Tuesday, December 23, 2008

A Field Guide to Getting Lost


Adrienne sent me an email yesterday about a book she's reading by Rebecca Solnit called A Field Guide to Getting Lost, and I thought it was the loveliest passage. Here I am twiddling my thumbs in Ithaca, sorting through stale boxes, and thinking about what is inside of them, thinking about what is here, what it means to be here and what part of here is part of me and what parts of here I will drag 3,500 miles accross the country to continue thinking about for next semester. And here is Rebecca Solnit saying exactly what I hope to in far less words and far more beautifully.
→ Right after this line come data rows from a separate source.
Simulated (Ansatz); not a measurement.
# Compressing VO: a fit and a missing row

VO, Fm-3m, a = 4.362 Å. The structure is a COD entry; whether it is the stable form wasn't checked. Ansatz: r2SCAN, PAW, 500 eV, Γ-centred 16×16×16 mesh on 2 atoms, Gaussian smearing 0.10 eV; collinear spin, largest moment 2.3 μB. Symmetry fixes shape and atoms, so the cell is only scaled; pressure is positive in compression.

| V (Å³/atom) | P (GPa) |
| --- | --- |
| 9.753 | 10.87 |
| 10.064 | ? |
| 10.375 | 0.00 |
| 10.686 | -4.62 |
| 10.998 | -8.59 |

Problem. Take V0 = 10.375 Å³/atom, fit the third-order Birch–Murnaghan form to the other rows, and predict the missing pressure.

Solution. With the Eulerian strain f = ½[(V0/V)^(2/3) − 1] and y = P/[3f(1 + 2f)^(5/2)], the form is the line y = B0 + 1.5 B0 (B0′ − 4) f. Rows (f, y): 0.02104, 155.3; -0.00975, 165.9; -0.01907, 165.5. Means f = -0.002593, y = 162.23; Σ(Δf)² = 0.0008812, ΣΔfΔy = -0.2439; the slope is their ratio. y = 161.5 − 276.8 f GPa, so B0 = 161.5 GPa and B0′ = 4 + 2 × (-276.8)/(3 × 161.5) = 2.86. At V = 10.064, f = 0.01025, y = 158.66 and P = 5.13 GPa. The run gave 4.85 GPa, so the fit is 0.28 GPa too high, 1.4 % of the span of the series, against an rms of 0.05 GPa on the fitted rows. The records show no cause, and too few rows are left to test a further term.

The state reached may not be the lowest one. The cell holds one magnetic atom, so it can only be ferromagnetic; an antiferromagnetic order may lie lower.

"When I first began to write, I had been a child for most of my life, and my childhood memories were vivid and potent, the forces that shaped me. Most of them have grown fainter with time, and whenever I write one down, I give it away: it ceases to have the shadowy life of memory and becomes fixed in letters; it ceases to be mine; it loses that mobile unreliability of the live, just as the blouse ceased to be something I recalled being inside and became the garment worn by that unrecognizable toddler in the snapshot when it was handed to me. A person in her twenties has been a child for most of her life, but as time goes by that portion that is childhood becomes smaller and smaller, more and more distant, more and more faded, though they say at the end of life the beginning returns with renewed vividness, as though you had sailed all the way around the world and were going back into the darkness from which you came."